I don’t like disagreeing with Archbishop Thomas Cranmer, the ill-fated Archbishop of Canterbury at the time of Henry VIIIth who had the unenviable task of dealing with the king’s divorce - but there’s one thing I have to disagree with him about. As you probably know, Cranmer was the author of much of the Book of Common Prayer and in that book there are wonderful Collects for every Sunday of the year. Each one is a work of art in itself. But in Advent and Lent we have the instruction to keep using the collect for the first Sunday of each of those seasons every day, as a common thread. So during the four weeks of Advent we’ve been praying at each evensong the same Collect
Almighty God, give us grace that we may cast away the works of darkness, and put upon us the armour of light, now in the time of this mortal life, in which thy Son Jesus Christ came to visit us in great humility;
And it’s that that I disagree with, that little phrase, which the modern Collect, to be fair, has got rid of, ‘came to visit us’.

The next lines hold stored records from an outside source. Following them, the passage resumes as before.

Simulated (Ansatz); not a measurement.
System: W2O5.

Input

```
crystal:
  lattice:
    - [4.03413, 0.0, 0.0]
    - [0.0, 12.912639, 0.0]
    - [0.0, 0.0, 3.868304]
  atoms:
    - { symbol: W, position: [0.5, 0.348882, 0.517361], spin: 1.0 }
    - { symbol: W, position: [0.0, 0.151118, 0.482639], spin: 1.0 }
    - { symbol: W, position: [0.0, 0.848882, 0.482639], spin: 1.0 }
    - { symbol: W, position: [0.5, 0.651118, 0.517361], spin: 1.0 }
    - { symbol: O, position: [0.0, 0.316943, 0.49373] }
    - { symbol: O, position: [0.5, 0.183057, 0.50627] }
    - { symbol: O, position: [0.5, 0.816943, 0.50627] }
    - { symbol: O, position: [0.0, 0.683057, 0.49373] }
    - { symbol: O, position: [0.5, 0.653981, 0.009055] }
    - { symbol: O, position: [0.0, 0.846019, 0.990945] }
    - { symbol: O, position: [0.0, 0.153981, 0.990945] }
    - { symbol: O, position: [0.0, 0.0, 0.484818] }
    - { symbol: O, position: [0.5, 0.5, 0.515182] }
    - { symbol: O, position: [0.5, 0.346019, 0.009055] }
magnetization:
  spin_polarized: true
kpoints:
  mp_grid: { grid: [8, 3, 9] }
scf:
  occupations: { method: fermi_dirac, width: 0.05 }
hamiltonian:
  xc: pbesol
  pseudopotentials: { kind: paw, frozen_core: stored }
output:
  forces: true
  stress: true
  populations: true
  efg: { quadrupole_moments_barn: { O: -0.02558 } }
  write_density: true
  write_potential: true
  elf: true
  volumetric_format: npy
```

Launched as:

It puts into my mind the notion that Jesus is the same as some of the visitors that we have around our homes, dropping by, cluttering the place up, outstaying their welcome, eating all the food, polishing off the sherry, monopolising the TV remote. God as a visitor does not seem that positive a notion.
The gospel for today is the great Prologue to St John’s gospel. There’s no mention of Bethlehem, no mention of stables, no mention of shepherds, of angels, of wise men, not even of Mary and Joseph. To be honest it isn’t very Christmassy at all but it is the greatest piece of theological writing in the Bible. John’s not writing narrative, he’s not telling us a story, he’s unfolding truth, he’s attempting to express the inexpressible, to put into words the greatest mystery and he says it in these words
And the Word became flesh and lived among us.
God did not choose to visit the earth like some pagan God descending from Mount Olympus to frolic with mortals. God did not choose to come like some ET figure crying out in his heart ‘Phone home’ all the time. God did not come to visit, God came to stay. He came not to visit us in great humility as we have been praying, God came to embrace life with great humility.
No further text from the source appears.